Dear church,

There are times Christians fail to see the world as God would have them to see it. We are creatures of the world, after all, and its ways have crept into us. It is natural for us to act as the world acts and to see things as the world sees things.

And when good or bad things happen, we tend to look – as the world does – for the reason those good or bad things happen. First, we look for natural causes. Maybe the environment was just right for that good thing or that bad thing to happen. Or maybe some person was standing by to effect something positive or negative in that situation.

There is wonderment at the moment about the Grizzly Creek fire and how it started. It began next to the highway. Was it a cigarette butt cast out the window? Was it some piece of metal creating sparks on the pavement? The fire, we are certain, did not spontaneously generate itself.

And so this is how the Christian thinks as well. We look for natural causes, and we appreciate it when we find them.

But the gospel is different, Paul would remind us.

I once was at a Christian youth conference and overheard two youth workers talking about the growth of a church nearby. The church apparently had a new pastor. One youth worker asked the other, “Are people coming because of his preaching?”

I never heard the answer, but I remember the question. It has stuck with me for years. We should be happy whenever we find good preaching. In churches, good preaching can draw crowds – and that is a good thing. Good preaching can set the gospel free in a person’s life.

But when there is good preaching, the preacher tends to develop fans. And fandom, within the kingdom of God, is not a good thing. “For when one says, ‘I follow Paul,’ and another, ‘I follow Apollos,’ are you not being merely human?”

This is how the world thinks about things. The church is founded and grows. Something must have caused it, and that cause must be a natural one. Some person made this happen. And it is natural for us to recognize that person.

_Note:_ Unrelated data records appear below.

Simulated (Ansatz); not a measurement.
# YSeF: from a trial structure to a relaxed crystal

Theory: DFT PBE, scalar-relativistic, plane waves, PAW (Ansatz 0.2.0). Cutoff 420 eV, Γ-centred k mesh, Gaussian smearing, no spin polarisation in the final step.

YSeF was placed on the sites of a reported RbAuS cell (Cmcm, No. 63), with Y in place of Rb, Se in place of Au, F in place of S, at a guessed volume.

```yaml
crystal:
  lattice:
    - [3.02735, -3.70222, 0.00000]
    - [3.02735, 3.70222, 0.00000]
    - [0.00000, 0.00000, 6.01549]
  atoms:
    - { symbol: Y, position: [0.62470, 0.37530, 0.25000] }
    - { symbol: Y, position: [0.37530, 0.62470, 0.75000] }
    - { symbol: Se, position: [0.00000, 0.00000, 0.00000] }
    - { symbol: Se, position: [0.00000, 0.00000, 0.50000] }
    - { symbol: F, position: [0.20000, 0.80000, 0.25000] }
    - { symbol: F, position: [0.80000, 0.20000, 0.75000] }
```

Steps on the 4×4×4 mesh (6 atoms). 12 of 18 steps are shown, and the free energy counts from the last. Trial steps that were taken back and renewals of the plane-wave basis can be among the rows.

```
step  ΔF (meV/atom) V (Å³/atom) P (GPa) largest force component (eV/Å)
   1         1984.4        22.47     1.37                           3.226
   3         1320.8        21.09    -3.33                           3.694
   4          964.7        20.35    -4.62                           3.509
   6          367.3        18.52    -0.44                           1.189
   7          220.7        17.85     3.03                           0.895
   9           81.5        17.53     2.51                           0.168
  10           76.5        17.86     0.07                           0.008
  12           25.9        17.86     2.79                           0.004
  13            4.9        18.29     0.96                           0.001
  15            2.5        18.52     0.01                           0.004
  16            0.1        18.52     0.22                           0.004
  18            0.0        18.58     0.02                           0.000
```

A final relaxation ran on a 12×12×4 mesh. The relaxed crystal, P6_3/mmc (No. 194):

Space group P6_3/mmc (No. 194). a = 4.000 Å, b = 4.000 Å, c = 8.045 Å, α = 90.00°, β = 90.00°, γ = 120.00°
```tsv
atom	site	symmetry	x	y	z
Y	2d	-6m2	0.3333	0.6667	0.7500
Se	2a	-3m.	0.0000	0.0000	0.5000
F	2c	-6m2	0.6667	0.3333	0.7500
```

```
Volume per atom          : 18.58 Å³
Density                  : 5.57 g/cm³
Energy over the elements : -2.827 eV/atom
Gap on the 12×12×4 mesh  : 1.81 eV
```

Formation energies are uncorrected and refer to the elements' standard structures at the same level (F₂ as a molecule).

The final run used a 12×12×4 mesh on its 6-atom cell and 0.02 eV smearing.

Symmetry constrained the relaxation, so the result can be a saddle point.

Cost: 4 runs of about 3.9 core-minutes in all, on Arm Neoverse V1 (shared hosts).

Paul asked the believers in Corinth who were saying these “merely human” things – “What then is Apollos? What is Paul?” Notice he didn’t ask “who” these fellows were. He wasn’t interested in their biographies or their talents or their personalities. Personhood wasn’t overly important in his question. No, Paul wanted to know “what” these men were.

Well, they were servants of God – servants who had jobs to do. Paul and Apollos were men who simply did the work God assigned to them – planting and watering – and then they stood back because it was God who produced the good thing that was happening. It is “only God who gives the growth.”

God creates the servants. And he creates them out of any old lump of clay he desires. God gifts them. God assigns them tasks. And God brings their work to fruition. God gives the growth.

Paul went on to write about what it is God was in the process of creating through the work of his servants. This was nothing less than the temple of God – the dwelling place of the Holy Spirit. “For God’s temple is holy, and you are that temple.” 

It is a sweet reminder about what we are as a collection of believers in Jesus Christ. We are, first and foremost, a group of people who are holy. The church is the new dwelling place of God’s presence on earth. It no longer is a tabernacle carried along by the Jewish nation as it wandered in the desert, and it’s no longer a temple on a hill in Jerusalem.

No, the temple of God is a people – the church – and it is a holy and precious thing to God.

All of this is too much for a man or woman to create on his or her own. It was too much for Paul or Apollos or Peter or whoever. There is no purely natural cause for such a thing. And try as we might to find that natural cause – a chain dragging along behind a car on the highway or a gifted speaker drawing in the crowds – we will not find it as it relates to the church.

And so Paul was trying to get those church members in Corinth to stop looking at the church in the way the world would look at the church – and to start looking at it the way God would have them look at it. We should no longer be acting in the way the world acts or looking at things the way the world looks at them.

“For all things are yours, whether Paul or Apollos or Cephas or the world or life or death or the present or the future – all are yours …” 

If any good thing has come to us in the faith from a gifted preacher, or from a Christian friend, or from a faithful parent or grandparent – we must recognize this good thing is a gift from God to an undeserving sinner. God had given the Corinthian church – a really strange and rebellious church – a great gift in the form of servants willing to share the gospel. God gave the church Paul and Apollos and Cephas.

These men, these servants – “what” they are – are gifts. They belonged to the Corinthians. They belong to us. We don’t boast about them. We simply receive them as gifts – and thank God. “All are yours.”

And if they are ours, if we have received and accepted these gifts, we recognize the gifts bind us to the Giver. We belong to Another. We belong to Christ. “All are yours, and you are Christ’s, and Christ is God’s.”

There are no so-called natural causes here. This life we live as Christians operates in the realm of divine gift. We receive daily the nourishment of God, which he sends to us in all sorts of ways, and we recognize what we’ve come to be – “in Christ.”